To keep the Rohingya alive


NEWAGE 
Feb 01,2020
JB Gerald
Rohingyas from Myanmar make their way through the rice field after crossing the border in Palang Khali in Bangladesh in October 2017. — Reuters

The Contracting Parties confirm that genocide, whether committed in time of peace or in time of war, is a crime under international law which they undertake to prevent and to punish.

— Article 1. The Genocide Convention

ON NOVEMBER 11, 2019, The Gambia filed at the International Court of Justice an application of proceedings against Myanmar, which alleged violations of the Genocide Convention committed by Myanmar against the Rohingya people. January 23, 2020, the International Court of Justice in a unanimous ruling rejected Myanmar’s attempts to dismiss the case and granted The Gambia’s request for provisional measures to protect the Rohingya people, demanding the government of Myanmar cease its acts of atrocity against the Rohingya.

The court, whose rulings are irrevocable, found that the Rohingya qualified as a protected group under the Genocide Convention. The ruling supports the finding of the United Nations Fact Finding Mission which in September 2019 realised that the Rohingya people were ‘at a serious risk of genocide.’ The Fact Finding Mission also found the ‘inference of genocidal intent.’ The court’s judges unanimously ordered Myanmar to comply with the Convention on Genocide and in four months to report to the court on the government’s compliance.

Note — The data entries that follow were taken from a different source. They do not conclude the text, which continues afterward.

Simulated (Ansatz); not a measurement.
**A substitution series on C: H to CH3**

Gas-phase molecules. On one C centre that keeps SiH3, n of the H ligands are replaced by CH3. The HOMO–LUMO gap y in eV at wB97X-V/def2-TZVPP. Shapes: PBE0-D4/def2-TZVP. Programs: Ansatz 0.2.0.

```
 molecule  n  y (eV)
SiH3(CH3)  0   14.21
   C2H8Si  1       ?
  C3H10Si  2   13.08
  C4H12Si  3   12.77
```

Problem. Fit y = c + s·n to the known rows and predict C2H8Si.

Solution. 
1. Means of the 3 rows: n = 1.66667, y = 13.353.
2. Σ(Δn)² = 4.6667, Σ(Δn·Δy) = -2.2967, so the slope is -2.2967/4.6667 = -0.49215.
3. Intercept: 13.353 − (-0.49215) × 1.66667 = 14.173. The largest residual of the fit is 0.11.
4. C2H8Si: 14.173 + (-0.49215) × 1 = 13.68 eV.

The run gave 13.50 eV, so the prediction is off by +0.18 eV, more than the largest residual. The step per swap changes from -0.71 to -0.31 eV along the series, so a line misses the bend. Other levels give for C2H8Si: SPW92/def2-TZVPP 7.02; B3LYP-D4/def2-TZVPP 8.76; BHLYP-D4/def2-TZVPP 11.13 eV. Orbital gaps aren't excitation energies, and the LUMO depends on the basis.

The court and media’s reluctance to simply call Myanmar’s treatment of Rohingya ‘genocide’ is possibly muted in order to move ahead immediately with protecting the Rohingya from further genocidal acts. It’s officially recognised that the entire group is at risk of genocide and the few means of protecting vulnerable groups from genocide are now to be tested. Canada has a particular interest in this since parliament has declared Myanmar’s actions towards the Rohingya genocide, and has supported The Gambia’s case at the International Court of Justice.

The corporate global media reporting of Aung San Suu Kyi’s defence of Myanmar is, like Myanmar’s military reports of its own innocence, surreal when challenged with evidence of what has happened in the Rakhine since 2012.

My Night’s Lantern genocide warning of August 27, 2012:

‘Myanmar (Burma): Buddhist persecution of Muslim groups which have lived in Burma for generations broke into rioting and killing in June; reports continue of ethnic cleansing of Rohingya Muslim peoples; 20 mosques are burnt; tens of thousands have fled; Bangladesh has at points closed its borders to more Muslim refugees. In response to protest by Saudi Arabia, the US state department denies that Myanmar’s armed forces, primarily Buddhist, are trying to ethnically cleanse Muslims. The Rohingya minority is at risk. Myanmar does not permit the Rohingya, citizenship. Rohingya women require government permits to wed (a marriage licence is also required in North America but without a bribe). Genocide warning. This year’s flooding in the South, extreme with a hundred thousand recent refugees, may increase the demand for food and shelter nationally. Military commands and private companies have confiscated tens of thousands of acres of farmland belonging to traditional farmers. Natural disasters of global warming may be a factor of ethnic cleansing and genocides. Historically the correlation between failure of a country’s agricultural base and subsequent genocide was evidenced in the Cambodian genocide under Pol Pot.’

Individual news accounts as well as organisational reports through the years since give evidence of an ongoing intention to wipe out the Rohingya by genocide. While it’s stated that genocide can only be declared by the courts, common sense and understanding precede this; the case at international court was a result of unavoidable evidence. When referring to Myanmar’s genocide of the Rohingya many legal authorities use the words ‘alleged genocide.’ The phrase is an insult to the victims. Knowing of the atrocities is it humane to still use the word ‘alleged’? The need for legal accuracy is complicated by the large amounts of money involved which have impeded recognising this crime of genocide.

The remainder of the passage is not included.